The ability to ‘port’ your mortgage could make or break your next house move. Here’s a roundup of what you need to know.
What does porting mean?
Porting a mortgage means transferring your current mortgage deal to a different property when you move house.
Why would you port your mortgage?
Most likely because you are tied into your current mortgage deal. This means if you were to pay it off and take out a new mortgage for your next home, you’d be hit with early repayment charges (ERCs)
Equally, you may not be tied in but want to keep hold of a particularly competitive rate. Lifetime tracker mortgages taken out before the 2008 credit crunch for example were – and still are – incredibly cheap.
Are all mortgages portable?
These days the majority of mortgages – whether they are fixed or variable – are portable.
Some smaller or more specialist lenders may not offer portable deals however, and it’s also less common among buy-to-let mortgages.
It’s always worth double-checking with the lender or mortgage broker whether a deal you are applying for can be ported.
Are there any circumstances where I won’t be able to port?
It’s not as simple as just packing up your mortgage and taking it with you to another property. The lender will underwrite the whole loan again and the numbers will need to stack up.
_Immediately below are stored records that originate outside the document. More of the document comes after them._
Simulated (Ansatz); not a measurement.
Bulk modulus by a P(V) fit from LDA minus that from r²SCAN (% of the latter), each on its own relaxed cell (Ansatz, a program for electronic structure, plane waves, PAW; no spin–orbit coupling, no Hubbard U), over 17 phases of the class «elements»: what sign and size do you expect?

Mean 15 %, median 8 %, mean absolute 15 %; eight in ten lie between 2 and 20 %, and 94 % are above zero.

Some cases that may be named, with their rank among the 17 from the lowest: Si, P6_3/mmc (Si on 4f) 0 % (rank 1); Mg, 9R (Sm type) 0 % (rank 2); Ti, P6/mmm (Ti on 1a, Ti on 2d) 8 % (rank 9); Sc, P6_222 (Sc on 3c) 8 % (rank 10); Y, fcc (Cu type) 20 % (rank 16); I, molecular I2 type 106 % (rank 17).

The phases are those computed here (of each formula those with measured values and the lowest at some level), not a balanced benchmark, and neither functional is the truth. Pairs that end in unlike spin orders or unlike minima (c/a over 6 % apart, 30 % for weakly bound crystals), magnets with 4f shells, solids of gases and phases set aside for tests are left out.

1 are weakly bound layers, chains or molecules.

Here are the most common reasons why it may not be possible to port your mortgage:
- Your circumstances have changed: You are earning less, have bigger monthly outgoings or your employment status has changed – say from permanent to contractor
- Your credit score has gone down: You have missed payments on your mortgage or other borrowing
- The new property is outside the lender’s remit: For example, it’s above a fast food outlet or is of unusual construction
- The lender’s valuation of the new property is too low: This could limit the amount of borrowing you have available or access to the new mortgage deal you need
What happens if my lender refuses to port my mortgage?
If you cannot get out of your current mortgage or make the sums work for your new home, you'll just need to wait until your mortgage deal has ended - which may not be long if you have only tied in for two years.
If the lender declines on the basis of the property itself, you may want to consider if you want to buy – or at the least get a comprehensive survey.
What happens if I port my mortgage to a more expensive property?
You can use any equity in your current home (the difference between what you sell it for and what you owe on your mortgage) as a deposit towards your new one. And, of course, any savings you have built up.
But if the amount remaining exceeds your current mortgage, you’ll need to top it up with additional borrowing.
Rather than being the same as your current mortgage, this extra slice of loan will be priced on whatever deals the lender is offering at the time.
It’s a good idea to try marry up any tie-ins between the two parts of your mortgage. For example, if you only have one year remaining of a fix on your main mortgage, you may want to avoid two-year tie-ins on your top-up lending.
What about porting a mortgage to a cheaper house?
If you are downsizing or taking a step down the property ladder, you may be in a position to pay back some of what you owe to the mortgage lender – and most mortgage deals will allow you to repay up to 10% a year of the outstanding balance each year without a charge.
If you want to repay more than this and are tied into your deal, ERCs will apply.
Are there fees involved to move my mortgage?
There are no ‘porting fees’ as such. Although you may be charged for a valuation that the lender will carry out to check your new property.
Can I still port if I don’t sell and buy at the same time?
In some circumstances, there may be an unavoidable delay between when you sell your current property and when you buy the next one – and the mortgage debt is paid back to the lender.
But in this case, most lenders will still allow you to port across the same deal usually with a grace period of around three months.
While you will need to pay any ERCs initially, they will be fully or partially refunded when you take the loan onto the new property.